1971
How can I answer concerns about overpopulation?
October 1971


“How can I answer concerns about overpopulation?” New Era, Oct. 1971, 40–42

“My ecology class in school hits hard at people who are selfish enough to bring more than two children into the world when it is becoming overpopulated and so highly polluted. How can I answer this?”

Answer/Howard M. Bahr

To determine whether or not an act is selfish, we must know the motives and values of the persons concerned. I hope you have discussed the word ethno centrism in your sociology or social science classes. Ethnocentrism is a term for the tendency of human groups to view their own values as right and proper and to view all other values or ways of doing things as incorrect, evil, or even selfish.

The phrase “people who are selfish enough to bring more than two children into the world” is a perfect example of ethnocentrism. The phrase says that obviously, anyone who could want more than two children must be selfish—and likely many other negative things as well, since he doesn’t think the way the teacher or the majority of the class thinks.

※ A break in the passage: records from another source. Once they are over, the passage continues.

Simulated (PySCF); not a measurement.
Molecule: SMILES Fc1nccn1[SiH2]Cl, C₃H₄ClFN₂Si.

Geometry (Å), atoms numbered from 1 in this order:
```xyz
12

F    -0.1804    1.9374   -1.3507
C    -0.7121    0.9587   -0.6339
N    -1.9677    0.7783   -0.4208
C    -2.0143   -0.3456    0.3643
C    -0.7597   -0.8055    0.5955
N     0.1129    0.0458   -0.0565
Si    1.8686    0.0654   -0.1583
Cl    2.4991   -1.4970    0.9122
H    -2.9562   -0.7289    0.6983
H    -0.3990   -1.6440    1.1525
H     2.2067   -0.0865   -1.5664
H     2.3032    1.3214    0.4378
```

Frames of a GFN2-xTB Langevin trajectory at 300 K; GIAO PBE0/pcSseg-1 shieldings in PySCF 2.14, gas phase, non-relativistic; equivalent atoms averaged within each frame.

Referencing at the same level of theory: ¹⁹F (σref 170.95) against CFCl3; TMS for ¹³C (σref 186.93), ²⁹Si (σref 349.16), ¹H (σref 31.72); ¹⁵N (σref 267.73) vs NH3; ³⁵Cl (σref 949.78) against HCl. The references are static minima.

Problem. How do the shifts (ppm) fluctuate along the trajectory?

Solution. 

Let’s examine a few examples that would represent selfishness from your classmates’ point of view. A governor launches a highway safety campaign to reduce accident fatalities; a physician struggles to keep elderly people alive; a nurse works to help premature or sickly children survive; a soldier takes prisoners rather than killing the helpless enemy; a social worker tries to improve hygienic conditions and thereby reduce infant mortality in a city slum.

Each example is one that expresses the value that people are important, that the sanctity of the individual human life outweighs the abstraction of overpopulation.

In terms of the original question, the people in these examples are all behaving selfishly in that they are maintaining or even increasing the size of the population because of their belief in some other higher value.

Stephen Crane once wrote a poem with a line to the effect, “Think as I think … or you are a toad.” The response was, “I will, then, be a toad.” In dealing with ethnocentric persons whose favorite cause has become overpopulation, people who have higher priorities had better resign themselves to being labeled toads. But that’s the burden of being different—and of having the gospel’s set of values.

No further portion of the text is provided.